Market Correlations – Statements and Assumptions

Occasionally, members and visitors to this website make a statement along the lines of “market X is doing this, so how come you think Gold is going to go up / down?”.

Such statements are based upon unacknowledged assumptions that the markets have a correlation. The problem with assumptions is they can be wrong. So is there a simple mathematical technique to determine if two sets of data are correlated, either positively or negatively?

Gold Daily 2016
Click chart to enlarge.

Yes, there is: by looking at the correlation co-efficient range between two sets of data.

Correlation co-efficient ranges from -1 to +1. A perfect positive correlation will have a correlation co-efficient of +1. A perfect negative correlation will have a correlation co-efficient of -1.

Two sets of data which have a positive correlation will have a correlation co-efficient between +0.5 to +1. Two sets of data which have a negative correlation will have a correlation co-efficient between -0.5 to -1.

Any two sets of data which have a correlation co-efficient between +0.5 and -0.5 are not correlated.

Any two sets of data which have a correlation co-efficient that spends any time between +0.5 and -0.5 does not have a correlation which is reliable. This area of unreliability is shaded in the chart above for several markets which are often assumed to have a correlation to Gold price.

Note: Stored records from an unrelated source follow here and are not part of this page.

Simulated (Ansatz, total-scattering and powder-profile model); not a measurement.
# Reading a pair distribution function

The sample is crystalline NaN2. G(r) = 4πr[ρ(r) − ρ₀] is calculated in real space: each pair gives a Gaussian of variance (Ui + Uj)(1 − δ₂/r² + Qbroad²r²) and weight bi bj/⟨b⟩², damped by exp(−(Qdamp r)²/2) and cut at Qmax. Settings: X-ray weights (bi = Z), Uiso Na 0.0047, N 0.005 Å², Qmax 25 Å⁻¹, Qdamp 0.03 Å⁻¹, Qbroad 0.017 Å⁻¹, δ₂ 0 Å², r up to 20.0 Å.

GDX, US Bonds, US Crude Oil, the US dollar index and even Silver do not have a reliable correlation with Gold price. All of these markets have correlation co-efficients which spend time in the shaded areas.

Even if these markets do sometimes exhibit a correlation with Gold, the point is that because this is not always true that when it is so it cannot be assumed to continue. The math shows that it does not.

To base an analysis of Gold on an assumption that another market is moving in a particular direction, and therefore Gold must move in a particular direction, is to base the analysis on assumptions and not data. Such assumptions are unreliable, and why you will not find them in my analyses.

To base an analysis of Gold on actual data and math is more likely to lead to accurate predictions and profitable trading. This does not mean the analysis will always be right, but it does mean the analysis will be based on facts and not assumptions.

This analysis is published @ 04:13 a.m. EST.